I guess *technically* it’s not quite as healthy or virtuous as some wholesome wholegrain, but when we’re talking salty goat’s cheese, garlicky kale and sweetly roasted beetroot, virtuousness is neither here nor there.
Kale, on the other hand, is decidedly virtuous, often touted as a ‘superfood’ whatever that means. I don’t think the trick to get us to eat vegetables should be to persuade us of their healthfulness though, that’s like trying to convince a teenager to do their maths homework because it will hold them in good stead for the future. Boring.

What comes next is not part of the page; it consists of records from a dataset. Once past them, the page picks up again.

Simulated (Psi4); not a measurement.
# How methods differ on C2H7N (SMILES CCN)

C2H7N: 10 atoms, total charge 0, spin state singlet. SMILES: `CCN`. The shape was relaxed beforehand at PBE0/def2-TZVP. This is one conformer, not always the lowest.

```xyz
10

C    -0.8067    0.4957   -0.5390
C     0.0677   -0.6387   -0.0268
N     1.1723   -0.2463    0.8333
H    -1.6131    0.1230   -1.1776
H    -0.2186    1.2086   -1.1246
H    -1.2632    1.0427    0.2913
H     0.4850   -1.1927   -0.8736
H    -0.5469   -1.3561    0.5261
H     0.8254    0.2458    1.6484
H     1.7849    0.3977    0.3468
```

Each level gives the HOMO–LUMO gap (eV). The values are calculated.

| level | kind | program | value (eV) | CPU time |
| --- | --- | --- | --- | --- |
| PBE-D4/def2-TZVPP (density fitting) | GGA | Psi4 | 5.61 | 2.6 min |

The thing that really got me onto kale was learning how to actually make it taste good. Kale is so often leathery and a bit…meh, when eaten fresh. For so many years I would try to eat it and I never really felt like it was delicate enough for a salad. That is, until I learned the Kale Secret: sprinkle it with olive oil and salt and then give it a *massage* in the salad bowl. Like a proper, serious rub. Granted, this means you probably are only going to want to eat kale salads made by yourself or people whose hands you don’t mind getting in and around your food, but if you want seriously GOOD KALE in a salad, you gotta be prepared to get a bit intimate with it.
That said, please enjoy this warm kale salad with shallots, beetroot and feta. It’s tangy, it’s salty, it’s sweet, it’s well massaged and very, very relaxed. It’s been listening to Enya. It’s good.